So as I’m sure if you are reading this blog, you know and love me, and you know this fundraising experience has not been that fun.
It’s been hard.
It’s hard risking your heart in asking for finances you don’t have.
It requires vulnerability.
It requires strength in accepting no or not right now.
It requires patience.
It requires love.
As I approach my next deadline with barely any funds for this mission, I admit I’m a bit discouraged. I’m a little disappointed. I’m frustrated. I’m confused. I’m still holy. I’m still hurting. I’m still trying. I’m still His.
Between my family’s battle with sickness as of late and lack of church support financially, I was left to consider again if this is where Jesus has me for the next year. I was thinking maybe some of my relationships needed time to heal over events in the last year in order for this money to come in. Or maybe God really is waiting until the last minute to show Himself in doing a miracle, in having me trust and depend on Him even more.
And as I cry out to Jesus over this and asking “what do we do?,” I’m finding myself so discontent. I’m dissatisfied and I think it’s a gift.
I’m hurt because I expected so much more from people around me.
I really thought that as I saw a need when I was in Ethiopia this past year that as I blogged about it, the money would just roll in and I’m finding that very little to nothing happened because of it. Granted some things happened and praise Him, but not everything.
It’s left me struggling with feelings of being invisible or as the saying goes painfully visible yet absolutely ignored. And it wasn’t just me but them.
I don’t want that to happen with this trip.
If I come across a needy family and I know God’s word and His heart for the poor (as I do), I want the finances to be there to help them. I want to be able to use this past experience in somehow teaching those around me the importance of sacrifice and somehow I’m finding I need a new approach because what I’ve been doing hasn’t been working. It’s not been effective.
Why do we not see them? Where is our heart? Why are our actions not about helping them? Why am I left to feel invisible? Of all the things we spend our money on, are not people God’s most prized “commodity?”
Do we get to rethink our budgets? Do we get to try even if it’s not in our budget? What is our next step in honoring God with His heart for the poor, the orphan, the widow, the person next door, the person we’ve never met overseas?
When we choose to not support the individual, we are choosing not to support other individuals, and our ripple from that matters.
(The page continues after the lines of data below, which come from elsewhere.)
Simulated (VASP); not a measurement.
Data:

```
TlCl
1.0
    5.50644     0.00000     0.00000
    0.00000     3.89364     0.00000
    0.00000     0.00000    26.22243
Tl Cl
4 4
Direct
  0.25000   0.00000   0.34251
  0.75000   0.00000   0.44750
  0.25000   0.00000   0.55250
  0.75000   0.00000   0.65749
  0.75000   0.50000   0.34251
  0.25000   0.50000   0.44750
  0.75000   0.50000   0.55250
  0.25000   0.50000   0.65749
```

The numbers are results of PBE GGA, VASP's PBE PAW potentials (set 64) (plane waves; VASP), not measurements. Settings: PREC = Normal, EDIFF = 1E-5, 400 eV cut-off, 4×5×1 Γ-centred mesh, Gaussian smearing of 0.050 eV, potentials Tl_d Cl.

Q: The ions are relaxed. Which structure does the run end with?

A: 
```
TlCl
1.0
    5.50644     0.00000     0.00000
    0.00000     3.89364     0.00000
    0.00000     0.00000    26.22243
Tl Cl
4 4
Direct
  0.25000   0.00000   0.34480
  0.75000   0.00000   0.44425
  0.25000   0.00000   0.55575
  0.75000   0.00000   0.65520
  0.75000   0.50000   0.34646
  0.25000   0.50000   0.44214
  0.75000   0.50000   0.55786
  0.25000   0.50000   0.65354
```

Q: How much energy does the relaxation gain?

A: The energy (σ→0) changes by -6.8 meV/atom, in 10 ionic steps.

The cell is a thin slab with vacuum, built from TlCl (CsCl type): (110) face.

Regardless, I want people to see Jesus in me. I want them to see Him in America. I want them to see Him in Costa Rica. In Nicaragua. In Honduras. In Bolivia. In Chile. In the Balkans. In Greece. In Romania. In Ethiopia. In Rwanda. In Uganda. In wherever He may have me. I want to be healed in the places that hurt and I want to be used of Him, by Him, for Him.
Missions is not a once in a lifetime opportunity. Missions is life. This is my life.
And I’m here to live it.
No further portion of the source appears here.